Tell Your Brain To Shut Up and Listen!

As promised, I embarked on the practice of mindfulness meditation to learn useful techniques on how to change our state of mind deliberately. The practice serves as a navigator through the ups and downs of life, transcending the fear and seeing things or the problem as they are. Meditation takes you to a place deep within yourself, a bridge to your inner wisdom that helps you stabilize distress—the optimal formula to nurture the best version of yourself.

At its core, the concept of mindful meditation is nothing more than being aware of what you are doing while you are doing it. It is not always about sitting in the Burmese position (mind you, it does help) and chanting a mantra but to be present at the moment. As Jon Kabat-Zinn writes in “Catastrophe Living,” unless you change your way of looking at things, no type of meditation will be useful in the long run. He frames a set of 7 fundamental attitudes that will help with the practice of being present. Non-judgingpatiencebeginner’s mindtrustnon-strivingacceptance, and letting go are to be part of your frame of mind to channel your energies and reach an alpha state. I will dive deeper into each of these attitudes in my upcoming “Mind Series.” 

The practice needs commitment! In the beginning, it will be very hard to include the above attitudes in your thought process, but merely keeping them in mind and applying them in small increments in your day-to-day ways, from eating habits to rituals or working systems, will eventually be ingrained in your thinking.

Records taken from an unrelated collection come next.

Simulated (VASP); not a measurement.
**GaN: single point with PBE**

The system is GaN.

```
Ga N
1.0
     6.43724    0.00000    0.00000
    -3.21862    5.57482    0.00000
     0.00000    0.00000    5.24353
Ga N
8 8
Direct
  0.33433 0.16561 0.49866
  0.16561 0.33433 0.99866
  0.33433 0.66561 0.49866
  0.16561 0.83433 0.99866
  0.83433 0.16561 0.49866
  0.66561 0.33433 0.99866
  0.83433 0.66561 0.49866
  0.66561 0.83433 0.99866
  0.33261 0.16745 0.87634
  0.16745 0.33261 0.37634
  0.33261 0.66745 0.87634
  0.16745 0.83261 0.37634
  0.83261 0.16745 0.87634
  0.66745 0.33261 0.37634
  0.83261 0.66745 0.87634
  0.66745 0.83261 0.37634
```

  • A good place to start is to take notice of your daily habits. For instance, pay attention to what you are eating as if it is for the first time that you are seeing or tasting that food. You can try with just one fruit or any other produce that you like. This exercise involves minding one moment to another and can be extended to other tasks and routines. 
  • Intentionally, build up your efforts and set aside a time during the day to quiet your mind and focus on your breathing.
  • Taking notice of the breath is the anchor that shifts our battling mind and anxieties to a relaxing and calming stage. The turbulence is still there, but even if it’s for a few minutes, this exercise enables you to reconnect to your ability to stay calm.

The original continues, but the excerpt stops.